One Friday last June, Stephanie Wilkinson, owner of the Red Hen in Lexington, Va., learned that Sarah Sanders was in the restaurant and concluded that the White House press secretary's service to an "inhumane and unethical" administration made her presence painful for the restaurant's staff. "I took Ms. Sanders aside and politely suggested she leave," Wilkinson recalled in a commentary for the Washington Post. "She agreed, equally politely." But it didn't stay quiet — a staffer took it to social media — and there followed a year of random hate correspondence, including a threat from "a Minneapolis area code" to set fire to the Red Hen. Still, Wilkinson wrote, there was also an abundance of support — her resistance wasn't futile.

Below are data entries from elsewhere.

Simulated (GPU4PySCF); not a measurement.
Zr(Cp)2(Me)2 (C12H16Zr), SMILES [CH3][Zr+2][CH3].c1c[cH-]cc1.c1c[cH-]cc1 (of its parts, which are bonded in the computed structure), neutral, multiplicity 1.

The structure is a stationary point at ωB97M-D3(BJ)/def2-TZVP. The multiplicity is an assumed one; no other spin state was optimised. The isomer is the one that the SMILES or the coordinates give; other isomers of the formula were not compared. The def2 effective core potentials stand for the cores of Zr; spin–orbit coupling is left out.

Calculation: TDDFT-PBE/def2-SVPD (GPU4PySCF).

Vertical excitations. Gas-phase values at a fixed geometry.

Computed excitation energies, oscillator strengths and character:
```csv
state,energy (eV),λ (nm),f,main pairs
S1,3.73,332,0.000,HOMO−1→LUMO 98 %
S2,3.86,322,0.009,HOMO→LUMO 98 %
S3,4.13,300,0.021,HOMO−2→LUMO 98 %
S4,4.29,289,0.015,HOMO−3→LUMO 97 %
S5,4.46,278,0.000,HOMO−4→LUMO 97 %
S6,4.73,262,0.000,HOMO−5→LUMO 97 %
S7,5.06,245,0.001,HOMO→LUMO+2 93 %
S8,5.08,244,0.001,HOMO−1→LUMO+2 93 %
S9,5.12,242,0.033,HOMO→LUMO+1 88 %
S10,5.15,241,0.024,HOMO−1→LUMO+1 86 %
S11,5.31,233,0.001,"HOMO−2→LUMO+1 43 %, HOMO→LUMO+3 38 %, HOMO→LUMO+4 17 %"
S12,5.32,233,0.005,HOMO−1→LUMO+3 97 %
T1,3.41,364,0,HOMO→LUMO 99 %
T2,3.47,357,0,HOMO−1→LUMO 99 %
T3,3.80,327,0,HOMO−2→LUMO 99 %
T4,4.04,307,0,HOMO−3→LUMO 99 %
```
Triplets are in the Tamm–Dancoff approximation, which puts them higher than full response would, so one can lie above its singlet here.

What she doesn't grasp is that her actions and those of her trolls are not wholly different. Though hers showed compassionate courage and the others' cowardice, both transferred political disagreement to an inappropriate setting.

Such coarsening of conviction is made easier by technology, even to the point of criminality. On Sunday, the Star Tribune reported a case in which a woman's abortion records were posted on Facebook without her consent. One post included her picture and called her a "baby killer." The privacy implications are terrifying and suggest an insufficiency in existing laws.

It's easy to lose perspective about the prevalence of such behavior. In one survey of 1,125 adults five years ago, 28% admitted participating in "malicious online activity directed at somebody they didn't know," which is — small? Though one might expect the proportion to have grown since.

It's also easy to perpetuate volatility. In a recent New York Times commentary, political scientist Greg Weiner writes that if "the era in which we live is always grave, earth-shattering, consequential," the result is "messianic politicians, especially presidents, to whom we give additional power to rescue us." But how to break such a cycle, when "cable news stations attract more viewers with the breathless chyron 'breaking news' than they would with one reading 'keep this in perspective' "?

By "chyron," Weiner meant the overlay of text at the bottom of TV screens that used to be known colloquially as a crawl. The industry-speak that's since risen in popular use comes from Chyron Corp., a provider of the technology. The company's name alludes to Chiron, a figure in Greek mythology who overcame the animalistic passions of his kind — the part-horse, part-human centaurs — and was renowned instead for wisdom and the art of healing.